I disagree with @lostaccount In Colorado, students that go to Stanford, Cornell or Carnegie Mellon summer school, and get very good grades, often get into multiple great colleges! Note, students who do summer school are working hard, learning to study with others, completing difficult coding or problems sets and having an amazing summer!
Carnegie Mellon does look carefully at their summer school student’s records as part of the application review. Its true that MIT does not seem to value getting an outstanding grade at a hard college level course like data structures at Carnegie Mellon, but in fact its VERY VALUABLE for Colorado students to meet their competition from the east coast, and get challenged!
The introductory college courses at U of Colorado are way easier typically, than the courses offered at Cornell, Stanford or CMU summer school,where the high school student is mixed in with VERY accomplished high school students and college students at the respective college, and expected to step it up to a much more rapid pace of learning and much harder material, in these six week programs. They are worth every penny for Colorado students, as 1. they figure out IF they can compete, and should they even bother to apply to a top ten college? 2. meet a professor for the first time, get taught more complex material and the credits are transferable to say Georgia Tech. 3. they actually can now get into UIUC, a U of California campus, or Georgia Tech as an OOS applicant, because they have college credits on their application with good grades AND IT MATTERS to Flagship state schools, which are some of the best if one cannot get into MIT!
College credit means a lot for many schools like UIUC and Georgia Tech. MIT, no they don’t care so much but perhaps they are missing something important ? Students need a challenge and this is one way to get challenged.
Most 16 year olds can make little to NO contributions to “research”. Its a lot of BS when high school kids get to do “research” at a college. Its usually very mundane work, except for very unusual circumstances here at U of Colorado.
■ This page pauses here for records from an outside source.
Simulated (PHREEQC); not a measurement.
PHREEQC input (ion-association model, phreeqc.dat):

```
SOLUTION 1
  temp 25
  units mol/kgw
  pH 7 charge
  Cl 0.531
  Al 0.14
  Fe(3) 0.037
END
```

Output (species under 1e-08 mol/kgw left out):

Note I am an MIT EC, and interview students at Fairview HS some years , where those research projects at U of Colorado are available to every top science student. Only a very exceptional student can put in enough hours over at U of Colorado, that it really helps them very much. Most are not able to dig in that much, not getting much help at U of Colorado, or really in way over their heads, because they are high school students, and they don’t have enough math or scientific background to understand whats going on the lab, but they certainly put in good effort!
Often taking college level classes would be better for that student and prepare them better for freshman year, the shock of the big step up in difficulty from IB to any freshman engineering program. But there is something to be said for “getting excited about science” by hanging in a lab.